These reports attribute the lack of cash in Cuba for the failure of these reforms. Cash is certainly problematic; the average Cuban receives about $20 per month in a worthless currency (and legal tender for Cubans). Foreigners and communist party elites exclusively use another currency. Ironically, the Cuban-exile community is a veritable Fed, sending $2.5 billion yearly to Cuba’s mostly white minority.
The significance is that all transactions in Cuba are cash only with no credit. There is no credit because there is no secure collateral and no secure collateral because there is no clear title to any property in Cuba.
Since 1959, all property has been stolen by the Cuban government from a Cuban or foreign entity. Some foreigners were paid as required by international law. However, the largest group of foreign claimants has never been compensated, the US owners.
More importantly, the Cubans have refused to compensate Cuban nationals, despite such provisions in the confiscatory decrees. These are the fortunate million who escaped and the unfortunate millions who remained, unable to leave.
Cubans were only recently permitted to “own” homes (not the land) and obsolete (Soviet) cars. Many homes were “redistributed,” so the threat of a property claim by another Cuban, especially a Cuban-American, remains real. Without clear title, there is no home equity.
Moreover, there are no protections to their so-called property rights: no contract sanctity, no independent judiciary and no transparent enforcement/regulatory agencies. The thriving culture of theft, fraud and corruption also prohibits lending.

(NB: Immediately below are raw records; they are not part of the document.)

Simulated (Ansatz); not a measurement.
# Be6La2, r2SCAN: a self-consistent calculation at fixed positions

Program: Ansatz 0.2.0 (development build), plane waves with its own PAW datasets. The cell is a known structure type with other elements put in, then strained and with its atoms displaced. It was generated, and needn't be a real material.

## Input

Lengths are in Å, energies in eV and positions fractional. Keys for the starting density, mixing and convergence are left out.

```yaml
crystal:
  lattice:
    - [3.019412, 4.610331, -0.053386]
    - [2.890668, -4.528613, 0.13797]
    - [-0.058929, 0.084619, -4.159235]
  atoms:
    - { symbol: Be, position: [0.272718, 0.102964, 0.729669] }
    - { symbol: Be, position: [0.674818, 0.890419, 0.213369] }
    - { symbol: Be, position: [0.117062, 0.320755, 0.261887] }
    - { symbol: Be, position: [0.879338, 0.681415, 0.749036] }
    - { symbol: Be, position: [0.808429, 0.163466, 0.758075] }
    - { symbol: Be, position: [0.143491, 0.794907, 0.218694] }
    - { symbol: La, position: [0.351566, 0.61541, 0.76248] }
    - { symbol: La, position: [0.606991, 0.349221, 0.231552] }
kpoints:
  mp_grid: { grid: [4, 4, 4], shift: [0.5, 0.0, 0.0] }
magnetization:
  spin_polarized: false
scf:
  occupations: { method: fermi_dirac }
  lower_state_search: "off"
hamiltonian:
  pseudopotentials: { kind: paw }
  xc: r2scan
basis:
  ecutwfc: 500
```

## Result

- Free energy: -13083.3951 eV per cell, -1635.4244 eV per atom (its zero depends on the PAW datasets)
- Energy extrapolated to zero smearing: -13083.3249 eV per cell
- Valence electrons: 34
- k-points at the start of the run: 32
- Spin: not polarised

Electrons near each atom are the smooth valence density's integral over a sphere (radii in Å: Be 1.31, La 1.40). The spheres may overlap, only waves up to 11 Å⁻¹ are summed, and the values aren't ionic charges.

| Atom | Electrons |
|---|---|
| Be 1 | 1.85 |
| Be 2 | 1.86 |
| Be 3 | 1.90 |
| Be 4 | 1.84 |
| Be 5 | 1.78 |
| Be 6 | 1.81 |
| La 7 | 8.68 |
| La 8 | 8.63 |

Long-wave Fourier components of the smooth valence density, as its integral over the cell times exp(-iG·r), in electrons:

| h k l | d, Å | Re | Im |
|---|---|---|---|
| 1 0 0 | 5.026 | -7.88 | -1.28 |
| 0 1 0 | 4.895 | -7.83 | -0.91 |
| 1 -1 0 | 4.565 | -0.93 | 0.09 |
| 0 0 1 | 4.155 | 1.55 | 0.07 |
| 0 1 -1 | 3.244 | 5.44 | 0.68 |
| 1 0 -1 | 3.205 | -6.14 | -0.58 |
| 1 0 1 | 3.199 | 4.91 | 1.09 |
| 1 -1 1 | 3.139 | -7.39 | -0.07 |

Yet, Americans want to trade with this Cuba and traffic in stolen properties, including confiscated brands and trademarks, and the misery of Cubans. This already occurs to a large degree with the bogus “people to people” travel licensed through the US Treasury.
The hypocrisy of condemning theft here, but not Cuba is as obvious as it is disgraceful. We must stand for the rule of law, certainly if we want commerce with Cuba.
In a recent conversation, a Cuban entrepreneur whose car service business is flourishing rightly feared that when it no longer suited the Castros, his activity will be criminalized and assets seized. He’s become a “conservative” and is very concerned.
He should be. He has the same protections today as in 1959. Accurate journalism may help. For now, it’s déjà vu all over again.